This essay describes the exhibition of creative artworks of 18 "contemporary ethnic women," which were displayed at the Balch Institute for Ethnic Studies in the Fall '98 season.  These ethnic women represented African American, Asian, Hispanic, and Native American cultural heritage.  Wilson describes how these artists used multiple visual modes such as painting, sculpture, photography, fabric art, and iconography to "engender" their female self embedded in, yet sometimes collided with, their heritage.

One highlight of the Balch’s Fall '98 season has been the exhibition, A Sense of Self: Contemporary Ethnic Women Artists. A Sense of Self presents the creative works of eighteen women artists from the Greater Philadelphia region that explore the complexities of ethnic experience and identity at the crossroads of gender, race, class, age, and sexuality. In doing so, the exhibit expands and depeens the Baich Institute’s mission to educate about American diversity through a variety of media. The works of art included in the show, by African American, Korean, Chinese, Latina, South Asian, Native American, and Jewish artists, raise important issues as they define and express issues faced by contemporary ethnic women: claiming and reinventing ethnic traditions as a source of female strength and power, locating and celebrating female ancestry or bonds between women, and struggling against racial and sexual objectification in American society as well as their own communities.

For some of these artists, ethnic traditions provide powerful and positive media for articulating a sense of self. The retablos of Marta Sanchez are updated examples of traditional religious painting which offer spiritual narratives of friendship and personal growth. According to Sanchez, drawing on traditional folk genres is an important way to reinvent her identity as Chicana distant from her community of origin: "Sometimes I feel as though I'm slowly fading out of my cultural circle. I'm a guest or a visitor.  In San Antonio I never had a question about my identity because there were so many Mexicanos and Chicanos there that I had a very fertile kind of cultural upbringing. When I came to the northeast I felt more of a longing. I’d have to recreate it because I'm not in my culture anymore.  That's not good or bad, but that's just the way it is. So I guess I reinvent." Katie Schuele, the adopted Navajo daughter of Anglo parents, it another artist who is reinventing tradition. For Schuele, reconnecting with Navajo culture is a means to construct a strong sense of female self: "I like the fact that in most Native cultures, the women are in charge.  The women are highly respected and they are in charge of the fields and give birth.   Unlike this culture, where women are not as respected.  But with Navajo people, women are the matriarchs and they’re honored they are in charge of nurturance."

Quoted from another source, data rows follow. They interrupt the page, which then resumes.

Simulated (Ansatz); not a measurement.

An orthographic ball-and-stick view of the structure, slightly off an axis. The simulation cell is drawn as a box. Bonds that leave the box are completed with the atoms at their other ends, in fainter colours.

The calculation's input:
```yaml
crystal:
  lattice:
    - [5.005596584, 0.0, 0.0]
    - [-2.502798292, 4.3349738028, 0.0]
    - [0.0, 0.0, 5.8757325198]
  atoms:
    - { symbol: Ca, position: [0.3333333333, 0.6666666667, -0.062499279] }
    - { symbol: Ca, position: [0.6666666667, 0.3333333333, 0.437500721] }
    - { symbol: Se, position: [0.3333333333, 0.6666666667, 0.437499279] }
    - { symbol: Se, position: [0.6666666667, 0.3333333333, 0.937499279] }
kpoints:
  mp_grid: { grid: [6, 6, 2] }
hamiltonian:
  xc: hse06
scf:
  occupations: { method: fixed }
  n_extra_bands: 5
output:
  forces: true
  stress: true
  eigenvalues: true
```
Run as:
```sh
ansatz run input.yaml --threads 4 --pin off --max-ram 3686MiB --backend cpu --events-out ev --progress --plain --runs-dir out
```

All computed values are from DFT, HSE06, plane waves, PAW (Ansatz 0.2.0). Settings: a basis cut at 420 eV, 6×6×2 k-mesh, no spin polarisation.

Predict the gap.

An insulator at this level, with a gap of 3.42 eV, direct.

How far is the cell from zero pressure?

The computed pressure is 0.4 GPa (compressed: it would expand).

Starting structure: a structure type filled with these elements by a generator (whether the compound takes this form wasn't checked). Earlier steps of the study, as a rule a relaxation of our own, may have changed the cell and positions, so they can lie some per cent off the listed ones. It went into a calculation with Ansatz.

Female ancestors provide another strong connection to the traditional, albeit with a difference, when the exploration of this ancestry brings forward previously effaced presences in male-dominated families or cultures. For example, Lorrie Kim pays tribute to her grandmother in a quilt made from inherited dress silks and in the process, re-envisions her lineage as a Korean American woman. The quilt Women’s Jokbo is based on Korean patrilineage books that trace a family’s history through the male line. Using a "Jacob’s Ladder" pattern, Kim transforms this lineage: "When I was a kid and was shown my maternal grandfather’s jokbo, my female cousin just pointed to it and said, ‘We’re not in there.’ I thought if you mapped out the Korean population according to the vertical lines of this patrilineage, and then you added the female relatives and family members, the connections would be very much more weblike, diagonal, and really spatially all over the place, very unruly and connective... It’s just a respatializing vision of genealogy." Identification with visible and active female ancestors can be complex and ambivalent as women position themselves in relation to previous generations. Gina Michaels portrays the unorthodox and many-faceted personality of her Jewish grandmother in an installation including sculpture (Goggin), text. and photography (I Never Heard...), celebrating her life while aware of the differences between them. According to Michaels: "My sense of self is very much derived in relation to my grandmother. Both in how I’m like her and how I'm not like her. She’s definitely a major point of reference. In many ways I was liberated from being a nice Jewish girl when she died. She never quite came to terms with the fact that what I did made my hands get really dirty...When I was living in New York, sh couldn’t understand why I was living in the Village and not on the Upper East Side. Getting a loft. Being an artist, especially a sculptor, is most definitely
odds with being a nice Jewish girl."

For other artists, ethnic cultures are more overtly oppressive to women’s sense of self and they actively critique traditions of male dominance in their communities. Annu Palakunnathu Matthew ironically draws on images from South Asian popular culture (movie posters, advertisements) in photographs that question gender norms from a woman’s perspective: "All my posters are created from situations that I personally experienced as a woman living and growing up in India.  I use Indian movie posters as reflections of the melodrama of stereotypical Indian life." In OK for Sex, Matthew interrogates the position of brides as commodities in a South Asian diasporic context, and criticizes the suppression of female sexual expression: "In India when a woman gets married she rmust be untouched and a virgin. If she isn’t it it affects her rating in the arranged marriage market. Whereas a man can have affairs and the same people consider this OK. According to them, he will then be able to give his virginal bride a better time. I find this to be a double standard." Meiling Horm lyrically communicates the tragic consequences of misogynist beliefs in her family’s traditional Chinese culture, embodied in the proverb, "When fishing for treasure, don’t pull out a girl." A reference to the traditional practice of "fjshing" for errant objects carried away during annual floods. "For me," Hom comments, "it made connections with other Chinese sayings like, ‘It’s better to raise geese than daughters,’ just because the daughter would always be leaving the family and it was a useless investment to spend too much time on them. I’ve been thinking of all the unwanted Chinese daughters. When you grow up female in traditional Chinese culture, it’s hard to have a sense of self. But I can remake that identity and that past that I come out of, and the history that it carries with it." Hom "remakes" this proverb through a stunning installation in which clay heads, round and smooth like river stones, are positioned or the floor while a prickly screen of thistles suspended over them blocks their access to a warm, rosy, open space above.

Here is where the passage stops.